Is preserving a marriage for the sake of children a bad idea?

LadyEmeraude

also known as Buttercup
Yesterday I had listened to a radio talk show that had many thoughts and opinions on preserving a marriage
for the sole sake of the children. Do you have thoughts on this?
 

It probably depends on the parents. If they can still provide a healthy environment for the children, then it might be okay. But if they're at each other's throats all the time, and there's a lot of yelling and screaming in the house, then definitely not. Of course, they might not be able to survive financially apart, but in that case, they wouldn't be staying together for the "sole sake of the children."
 
I think that depends on the kids. Older kids can weather things better than younger ones. The question is how the antics of the parents are affecting the kids. If one parent is continually running down the other, and being extremely negative; if that upsets the kids, why stay together. I don't know how effective is acting like all is well in the marriage, the kids aren't deaf and blind. Are there parents who can act civilly, sanely, and be sensative to their spouces and their families during a divorce? No.
 
Nathan, I think kids could resent it if they divorced or if they stayed together. A lot of personalities at play, both adult & juveniles.

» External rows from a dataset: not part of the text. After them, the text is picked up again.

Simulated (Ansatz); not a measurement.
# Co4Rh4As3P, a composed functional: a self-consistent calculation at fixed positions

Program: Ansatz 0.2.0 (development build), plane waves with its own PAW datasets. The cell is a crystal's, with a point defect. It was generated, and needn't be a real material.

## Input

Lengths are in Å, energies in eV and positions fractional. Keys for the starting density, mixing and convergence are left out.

My cousin separated from her husband & didn't divorce. It was better that he'd moved out because of the way he was (long story). He didn't do anything to support the kids after he left & she worked hard, but didn't make much money to support three. He passed away about year or so later & the kids ended up with his SSA disability benefits.

One man I worked with stayed married until the youngest was 16. He & his wife felt it was better to provide a stable house as long as they could. Another co-worker & his wife who knew them both said they got along, but it just wasn't working for them. They still got along after the divorce.

Each situation is different & there is no way what works in one will work in another.
 
Yesterday I had listened to a radio talk show that had many thoughts and opinions on preserving a marriage
for the sole sake of the children. Do you have thoughts on this?
After witnessing a friend who's marriage ended and seeing how they fight constantly over the kids and custody and who gets to see who and when, and how one called CPS on the other because of a scratch one child received and getting that parent banned from seeing only that one child for a year and how the one child was jealous of the other kids who got to see the other parent, plus a ton of other stressors.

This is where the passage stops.